Using the Split method in C#

Abstract Wall

I’ve been playing with a little C# program to transfer marks into a spreadsheet. It is not a very clever program,  and probably took me longer to write than it would have taken me to actually type in the numbers, but it was much more fun, and next year I’ll be ahead of the game…

Anyhoo, one of the things I had to do was split up full name into set of strings to get the first name and surname. I used the Split method to do this, which is supplied free with the String class.

Split is wonderful. It does exactly what you want, plus a little bit more, and so I thought it would be worth a blog post. Split looks a bit scary, because it returns an array of strings, which is something you might not be used to.  The other thing that you might not like about Split is that you have to give it an array of separators, which looks a bit of a pain but actually gives you a lot of flexibility. My first string was a bunch of names separated by tab characters. Easy.

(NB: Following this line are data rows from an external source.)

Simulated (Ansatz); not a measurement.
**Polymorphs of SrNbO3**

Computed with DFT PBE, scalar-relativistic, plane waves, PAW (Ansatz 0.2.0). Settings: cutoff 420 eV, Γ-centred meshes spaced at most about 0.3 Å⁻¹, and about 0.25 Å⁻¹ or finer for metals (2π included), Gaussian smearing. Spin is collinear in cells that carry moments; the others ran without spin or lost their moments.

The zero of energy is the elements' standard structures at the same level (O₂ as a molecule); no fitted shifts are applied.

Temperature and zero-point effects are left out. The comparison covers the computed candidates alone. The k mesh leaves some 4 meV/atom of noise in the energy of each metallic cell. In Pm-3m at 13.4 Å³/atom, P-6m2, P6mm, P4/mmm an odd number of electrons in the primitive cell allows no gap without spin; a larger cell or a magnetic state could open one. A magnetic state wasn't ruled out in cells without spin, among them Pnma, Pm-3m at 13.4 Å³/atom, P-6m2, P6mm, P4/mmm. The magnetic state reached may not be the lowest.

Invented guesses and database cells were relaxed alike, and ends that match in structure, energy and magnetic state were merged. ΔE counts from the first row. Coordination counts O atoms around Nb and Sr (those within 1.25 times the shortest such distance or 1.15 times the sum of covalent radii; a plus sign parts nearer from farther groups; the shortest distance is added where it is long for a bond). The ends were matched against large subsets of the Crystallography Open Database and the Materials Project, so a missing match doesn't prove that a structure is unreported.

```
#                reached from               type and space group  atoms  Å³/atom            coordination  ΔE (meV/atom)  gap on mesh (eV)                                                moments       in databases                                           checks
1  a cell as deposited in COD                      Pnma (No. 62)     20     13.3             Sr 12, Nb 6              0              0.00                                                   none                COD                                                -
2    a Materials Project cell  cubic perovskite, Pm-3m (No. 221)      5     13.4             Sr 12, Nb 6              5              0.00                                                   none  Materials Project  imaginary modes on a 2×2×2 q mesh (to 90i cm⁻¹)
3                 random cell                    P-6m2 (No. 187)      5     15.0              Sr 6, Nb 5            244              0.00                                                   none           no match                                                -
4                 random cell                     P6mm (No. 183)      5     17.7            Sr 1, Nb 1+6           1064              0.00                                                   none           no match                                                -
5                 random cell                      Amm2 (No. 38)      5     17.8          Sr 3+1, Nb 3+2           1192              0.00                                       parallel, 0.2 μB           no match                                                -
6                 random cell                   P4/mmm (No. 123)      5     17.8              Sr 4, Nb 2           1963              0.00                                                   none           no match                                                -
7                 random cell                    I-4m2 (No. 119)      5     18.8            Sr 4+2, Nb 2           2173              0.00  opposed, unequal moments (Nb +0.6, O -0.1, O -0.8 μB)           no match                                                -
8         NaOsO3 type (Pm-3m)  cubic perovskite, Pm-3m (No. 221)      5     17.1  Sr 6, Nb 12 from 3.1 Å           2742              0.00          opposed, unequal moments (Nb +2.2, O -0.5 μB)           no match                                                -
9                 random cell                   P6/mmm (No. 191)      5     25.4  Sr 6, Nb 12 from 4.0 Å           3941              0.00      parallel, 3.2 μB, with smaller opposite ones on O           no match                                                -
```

string sampleName = "Rob\tMiles";
char[] tabSep = new char[] { '\t' };
string [] allNames = sampleName.Split(tabSep);

The code above would make an array called allNames which holds two string elements, one with "Rob" in it and one with "Miles" in it. To handle the fact that some people have lots of first names I can get the surname (which is the last string in the sample name) by using the Length property of the allNames array:

string surname = allNames[allNames.Length-1];

Remember that this code will not end well if the starting string is empty, as this means that the allNames array will not contain any elements and your code will say a big hello to the ArrayBoundsException shortly afterwards running the above.  My perfect solution checks the Length of the allNames array and displays an error if this is zero.

The second problem I had was to do the same split action on a list of names which were separated by either comma or space (or both). First thing I had to do was create an array of delimiters:

char[] wordSep = new char[] { ',', ' ' };

Now words are split on these two separators. Bad news is that if I give the Split method a string that contains a bunch of both kinds:

string sampleName = "rob,    Miles";

- this means that I get a whole array of  strings (in this case 6) lots of which are empty. Just finding the surname (which should be the last string) would still be easy enough but finding all the proper names in the rest of the array would be a pain. Turns out that Split has got this covered though, you can add an option that controls the behaviour of the split so that it ignores the empty items:

string[] allNames = fullName.Split(wordSep, 
                      StringSplitOptions.RemoveEmptyEntries);

The option is a bit of a mouthful, but as you don’t need to say it this is not really a problem. The great thing though is that all those nasty extra empty strings are removed, leaving allNames just holding the two strings I really want. Split is actually very useful and it will work on really big strings. I used it to split a list of several thousand words and it worked a treat.